Weeeeeelll...
I'm familiar with two (2) common kinds of "2FA" implementations. TOTP and SMS.
Of those two, only SMS is actually a second factor, albeit not a particularly secure one. TOTP is fundamentally a password, and two passwords are no different than one password.
I see this view a lot. It's wrong. TOTP is fundamentally different to a password, as the stored "password" (by which I presume you mean the key) is never transmitted anywhere.
TOTP in fact has one property that makes it potentially* the most secure of all 2FA methods: it can be used airgapped. As the credential you type into the 2FA form is not the saved secret.
* I say "potentially" because the relative inconvenience + human factors conspire to make it less secure than e.g. U2F in most cases. But assuming hypothetical perfect conditions, there would be nothing more secure than TOTP for 2FA.
You’d need to type a nonce into the dongle, then type the result into your computer.
TOTP is just a password. Also, in practice, the server has to have non-air-gappped access to a TOTP generator, so it’s not really air gapped at all.
Read up on the great RSA key fob recall for an example of TOTP-style auth gone horribly wrong.
> You’d need to type a nonce into the dongle, then type the result into your computer.
That would be a cool augmentation of digest auth, but afaik is hypothetical currently (at least as far as common use goes). I can use TOTP airgapped right now.
> in practice, the server has to have non-air-gappped access to a TOTP generator
This is a fair point, but requiring full server compromise is still a nice step up from being mitm-able.
> so it’s not really air gapped at all
That seems like a rather extreme conclusion to draw. Client-side only air gapping is still airgapping, the fact it doesn't extend to protection from server compromise doesn't completely invalidate the benefits.
Are you familiar with SRP?
TOTP has all of the properties of passwords, and no properties that passwords don't have. That makes it... a password.
I would say SRP is strictly a misnomer (though it's a useful conflation). Generally speaking password is a value provided for authentication (if it's no longer being "provided", as in SRP, it's something different... but I understand using a familiar word for that something different is helpful when communicating).
Either way, in saying TOTP was "just a password", the point you were trying to make was that TOTP is "no different than and therefore no better than a 2nd traditional password". The fact it's not transmitted makes it very different to, and better than, a traditional password. So whatever you want to define the definition as, the point stands.
> and no properties that passwords don't have
It has 1 property that passwords don't have: it is not transmitted!

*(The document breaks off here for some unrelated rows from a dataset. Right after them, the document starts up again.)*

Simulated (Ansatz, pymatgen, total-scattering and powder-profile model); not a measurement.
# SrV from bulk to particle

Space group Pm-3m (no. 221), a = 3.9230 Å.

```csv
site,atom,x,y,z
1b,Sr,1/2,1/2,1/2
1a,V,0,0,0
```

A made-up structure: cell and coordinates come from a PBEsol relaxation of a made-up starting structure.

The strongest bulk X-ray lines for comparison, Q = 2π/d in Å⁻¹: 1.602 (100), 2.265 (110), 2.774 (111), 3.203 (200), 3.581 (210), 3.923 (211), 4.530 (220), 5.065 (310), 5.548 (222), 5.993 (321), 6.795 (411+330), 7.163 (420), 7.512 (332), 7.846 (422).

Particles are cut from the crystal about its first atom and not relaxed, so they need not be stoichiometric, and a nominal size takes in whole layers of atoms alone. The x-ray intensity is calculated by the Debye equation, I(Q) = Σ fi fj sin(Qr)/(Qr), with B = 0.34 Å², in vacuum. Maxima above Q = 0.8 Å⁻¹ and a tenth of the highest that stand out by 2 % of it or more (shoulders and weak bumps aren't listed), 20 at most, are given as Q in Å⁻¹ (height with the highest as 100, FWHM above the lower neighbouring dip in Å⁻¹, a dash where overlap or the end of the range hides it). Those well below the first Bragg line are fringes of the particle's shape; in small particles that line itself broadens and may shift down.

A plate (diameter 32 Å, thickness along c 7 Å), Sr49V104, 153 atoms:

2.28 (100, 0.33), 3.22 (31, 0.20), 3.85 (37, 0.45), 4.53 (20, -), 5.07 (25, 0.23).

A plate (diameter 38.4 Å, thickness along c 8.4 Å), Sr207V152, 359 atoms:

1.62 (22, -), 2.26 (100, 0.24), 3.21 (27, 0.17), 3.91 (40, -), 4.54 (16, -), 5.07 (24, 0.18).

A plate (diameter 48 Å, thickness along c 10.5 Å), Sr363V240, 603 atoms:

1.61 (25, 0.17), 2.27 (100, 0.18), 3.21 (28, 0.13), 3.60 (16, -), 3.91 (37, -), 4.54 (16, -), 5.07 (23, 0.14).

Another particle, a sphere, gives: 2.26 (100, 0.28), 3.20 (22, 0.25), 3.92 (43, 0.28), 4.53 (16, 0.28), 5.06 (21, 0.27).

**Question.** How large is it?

TOTP is a password. The fact that it is a password doesn't matter though since it is something you have (and can't know) which augments the something you know. This satisfies the intent of MFA.
Slight detail that’s of course completely irrelevant.
You realize that, out of the many comments I've made in this tree, the one you responded to was the one that said
> Are you familiar with SRP?
There are more ways of compromising someone's information than capturing it in transit. If you give me your phone, I can read your TOTP seeds straight out of Google Authenticator.
The "Password" named in "Time-based One Time Password" is the temporary generated value you transmit. It's not what's stored on the TOTP device, so in the context of this discussion, that temp value isn't what the gp was referring to.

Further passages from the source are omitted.